Microplastics and wastewater from roads

Large quantities of microplastics are found in wastewater from roads. It comes from the abrasion of car and lorry tyres, polymers and bitumen contained in asphalt, shoe soles and road markings. Particularly during heavy rainfall, plastic particles are often washed off the road not only into the sewage system, but also onto fields and into bodies of water. On roads with little traffic, road wastewater is not always discharged via the sewage system into a road wastewater treatment plant (abbreviated in German to SABA), but is instead discharged unfiltered into the nearest body of water or seeps into the subsoil.

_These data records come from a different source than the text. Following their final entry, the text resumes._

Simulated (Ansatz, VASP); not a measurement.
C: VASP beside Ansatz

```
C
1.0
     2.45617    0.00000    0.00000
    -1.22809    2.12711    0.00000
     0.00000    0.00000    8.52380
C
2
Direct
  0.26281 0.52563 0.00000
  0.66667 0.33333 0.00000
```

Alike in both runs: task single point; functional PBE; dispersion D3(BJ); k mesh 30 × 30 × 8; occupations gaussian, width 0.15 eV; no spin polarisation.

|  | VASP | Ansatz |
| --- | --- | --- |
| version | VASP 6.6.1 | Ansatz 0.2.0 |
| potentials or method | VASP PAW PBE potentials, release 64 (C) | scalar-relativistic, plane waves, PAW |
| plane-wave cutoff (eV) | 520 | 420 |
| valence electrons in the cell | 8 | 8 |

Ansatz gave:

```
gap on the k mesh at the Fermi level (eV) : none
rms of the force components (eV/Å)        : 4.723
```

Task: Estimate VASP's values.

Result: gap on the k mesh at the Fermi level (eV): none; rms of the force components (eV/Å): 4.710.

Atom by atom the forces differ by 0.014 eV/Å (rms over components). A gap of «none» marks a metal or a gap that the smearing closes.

Researchers at Empa have taken a closer look at the abrasion material of tyres: micro-rubber. They have calculated that between 1988 and 2018, around 200,000 metric tons of micro-rubber could have accumulated in the environment in Switzerland. According to these calculations, about three-quarters remain in a five-m-etre-wide strip to the left and right of the road, 5 percent end up in the soil beyond the strip and 20 percent in water bodies
(source: “Rubber in the Environment”, Empa, 2019).

In a study by the Fraunhofer Institute UMSICHT, the researchers identified tyre abrasion as the biggest cause of microplastics in the environment in Germany. The abrasion of asphalt takes third place, shoe soles seventh and road markings ninth place.